To gather the specific properties of each request, I look for specific log messages using regular expressions. The majority of the properties come from the Method request headers and Method response headers messages. To parse those, I wrote a function named Split-Headers; you can find the source code to this function in the PowerShell script. Note that I use the Successfully completed execution message to calculate the total elapsed time of the request:

        # Look for log messages with specific patterns
        switch -Regex ($logMessage) {

            '^HTTP Method: (\w+), Resource Path: (.+)$' {
                $requestObj |
                    Add-Member -MemberType NoteProperty -Name method       -Value $Matches[1] -PassThru |
                    Add-Member -MemberType NoteProperty -Name resourcepath -Value $Matches[2]
            }

            '^Method request headers: \{(.*)\}$' {
                Split-Headers -headers $Matches[1] -prefix request | ForEach-Object {
                    $requestObj | Add-Member -MemberType NoteProperty -Name $_.name -Value $_.value
                }
            }

            '^Method response headers: \{(.*)\}$' {
                Split-Headers -headers $Matches[1] -prefix response | ForEach-Object {
                    $requestObj | Add-Member -MemberType NoteProperty -Name $_.name -Value $_.value
                }
            }

            '^Method completed with status: (\d+)$' {
                $requestObj |
                    Add-Member -MemberType NoteProperty -Name httpstatus -Value $Matches[1]
            }

            '^Successfully completed execution$' {
                $elapsed = $thisLogEvent.timestamp - $requestObj.timestamp
                $requestObj |
                    Add-Member -MemberType NoteProperty -Name elapsed -Value $elapsed
            }
        }

Once I have the request objects, it's simply a matter of writing them out in JSON format to a new CloudWatch stream, since AWS CloudWatch Logs Insights will automatically discover fields in JSON-formatted data. For simplicity, I simply wrote the contents to the console, knowing that they would be captured in the AWS CloudWatch Logs:

# Write out each request object
$requestObjects.Values.GetEnumerator() | ForEach-Object {
    Write-Host ($_ | ConvertTo-Json -Compress)
}

Below are the results. The "[Information]" text comes from the PowerShell host that AWS uses (which I'll explore in another post). Since it sits outside of the JSON formatting, it doesn't get in the way.

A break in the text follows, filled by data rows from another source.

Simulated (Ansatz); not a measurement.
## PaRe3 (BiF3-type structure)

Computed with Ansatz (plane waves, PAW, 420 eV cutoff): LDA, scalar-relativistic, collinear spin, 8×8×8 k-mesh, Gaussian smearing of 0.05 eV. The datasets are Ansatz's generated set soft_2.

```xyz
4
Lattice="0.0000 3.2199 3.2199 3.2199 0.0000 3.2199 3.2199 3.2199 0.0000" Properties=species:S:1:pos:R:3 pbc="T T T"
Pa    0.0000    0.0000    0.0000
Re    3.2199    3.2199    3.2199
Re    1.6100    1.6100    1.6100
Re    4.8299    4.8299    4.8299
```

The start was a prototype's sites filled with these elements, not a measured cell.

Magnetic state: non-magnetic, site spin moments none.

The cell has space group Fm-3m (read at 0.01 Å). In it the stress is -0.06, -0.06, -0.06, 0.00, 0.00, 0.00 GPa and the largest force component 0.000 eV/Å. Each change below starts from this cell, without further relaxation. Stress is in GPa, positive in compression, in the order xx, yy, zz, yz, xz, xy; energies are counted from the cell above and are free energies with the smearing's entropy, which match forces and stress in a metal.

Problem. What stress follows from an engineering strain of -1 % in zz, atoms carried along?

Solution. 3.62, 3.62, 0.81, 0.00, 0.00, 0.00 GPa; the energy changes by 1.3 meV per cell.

CloudWatch Log Steam output from PowerShell Lambda Function

In fact, expanding the record right within the AWS Console will format the JSON nicely:

CloudWatch Log Steam output from PowerShell Lambda Function with JSON message expanded

If I use CloudWatch Logs Insights on the PowerShell scrpts Log Group, it discovers all of the JSON fields:

CloudWatch Logs Insights with all JSON fields discovered

And now we can set up some more useful queries. Here are a couple that I popped into a dashboard. Of course, I don't have any real traffic yet, but I'm prepared for when it happens!

CloudWatch Logs Insights Dashboard with Top Ten Pages Requested and Top Ten 404 Errors

The actual queries used in the dashboard are:

Top Ten Pages Requested

filter resourcepath like /^/[^\.]*$/
| stats count(*) as Count by resourcepath as Page
| sort Count desc
| limit 10

Top Ten 404 Errors

filter httpstatus = '404'
| stats count(*) as Count by resourcepath as Page
| sort Count desc
| limit 10

Hey, What Are Those?

Even for a site that gets almost no traffic, I learned something from analyzing the logs. The list of 404 errors is especially telling. Initially, I had no idea what was causing the apple-touch-icon-XXX.png requests. After a couple of quick searches, I had my answer, but the point is that I would have never have known about them without the logging analysis. (And I'll explain them in an upcoming post!)

A Disadvantage To This Approach

Setting up this logging mechanism was quick and easy, especially since I could leverage my PowerShell knowledge and I didn't have to worry about creating my own CloudWatch Log Stream. But one slight disadvantage to this approach is that the timestamps used by CloudWatch Logs Insights are the timestamps of the script, not the timestamps of the original events! They are close; in the example above, the timestamp of the processed log message was only 29 seconds behind the timestamp of the original log message. But they are different, which may or may not be significant in your use case.

The proper fix for this, of course, is to simply write the JSON message to a separately-created Log Stream using the CloudWatch Logs API, where you can pass the actual timestamp value as a parameter. This approach requires some coding, and it also requires that the Lambda function has permission to create a Log Stream.

One other point is that the logs here come exclusively from API Gateway. CloudWatch Logs Insights does not allow for any "join" operations between different Log Groups, so if you include the logs from another source (e.g., Lambda), they would not be related in any way.

Summary

Although I should still learn Python, AWS Lambda's support of PowerShell means that my years of PowerShell experience can be put to use to write rich Lambda functions. Using this knowledge, plus the built-in CloudWatch Logs Insights tooling, I was able to quickly spin up a couple of dashboards that provided me some real data -- and some new items to work on!

One of the best parts of attending Microsoft Ignite, at least for an extrovert like me, is the random conversations you have with people from all parts of the industry. This story is a prime example of learning something awesome at a conference, not from a conference.↩
For now, at least. Python is extremely popular these days and as a result, it's showing up everywhere. The writing is on the wall... I need to learn it.↩